Sampling distribution, Type II errors, and one-tailed tests

#1
For the past year, I have spent about 4.00$ a day for lunch, give or take a quarter or so.

(a) draw a rough sketch of this distribution of daily expenditures
(b) if, without looking at the bill, I paid for my lunch with a 5$ bill and recieved 0.75$ in change, should I worry that i was overcharged
(c) explain logic in part (b)

This has to do with sampling distribution but I have zero idea how to go about doing this. I was also asked what a "Type II error" would be in this question, and why I might want to adopt a one-tailed test, which tail I should choose, and what would happen if I chose the wrong tail.

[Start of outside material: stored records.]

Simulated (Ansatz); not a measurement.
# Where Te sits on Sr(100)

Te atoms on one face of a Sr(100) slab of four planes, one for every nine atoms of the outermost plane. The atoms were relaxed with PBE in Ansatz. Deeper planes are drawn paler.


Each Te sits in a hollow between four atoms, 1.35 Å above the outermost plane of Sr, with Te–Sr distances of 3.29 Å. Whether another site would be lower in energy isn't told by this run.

I know Z scores are probably used, but I can't figure out how to set this all up.
 

trinker

ggplot2orBust
#2
For the past year, I have spent about 4.00$ a day for lunch, give or take a quarter or so.
Hint: this is your mean and standard deviation

Go from there and if you need more help come back, report what you've tried and ask for further assistance. If you figure it out let us know that too.
 
#3
The mean is $4; there are 2 standard deviations, both $.25, correct? Because it says give or take a quarter or so? Would you have advice on what the easiest way to convert $4.25 into a z score is? I'm trying to figure out how many SDs above or below the mean $4.25 is.
 

trinker

ggplot2orBust
#4
The mean is $4; there are 2 standard deviations, both $.25, correct?
Yes but not the 2 standard deviations. .25 is just the standard deviation which is a measure of how much your payment varried from the mean. 2 standard deviations would actually be \(\pm .50\) cents (which 95% of the population would fall into (so 95% of the time you paid between 3.50 and 4.50. You may want to check out some googling on the central limit theorem.

Would you have advice on what the easiest way to convert $4.25 into a z score is?
Check out this wiki reading on standard (z scores) (LINK)
 
#5
Alright, what I have right now is z=(4.25-4.00)/0.25 = 1
P( z > 1.5 ) = .159
If alpha is generally set at .05, then P>alpha
This means that I was most likely overcharged, correct?
 

trinker

ggplot2orBust
#6
You getting more of it.

P( z > 1.5 ) = .159
Where did the 1.5 come from? I think you meant 1

If alpha is generally set at .05, then P>alpha. This means that I was most likely overcharged, correct?
We reject the null hypothesis when p is less than alpha. What does that mean for you?
 
#7
I am a little confused, I was just told by somebody that the standard deviation for this equation is 0.083; this makes the z-score = 3.012. Do you have any idea how they got the number 0.083? Is this correct?
 
#9
It was somebody who worked for Just Answers; I asked why and didn't get a good explanation, but oh well, I'll dismiss it. Still need to work on the original problem, I'll let you know what I come up with and see what advice you might have and go from there.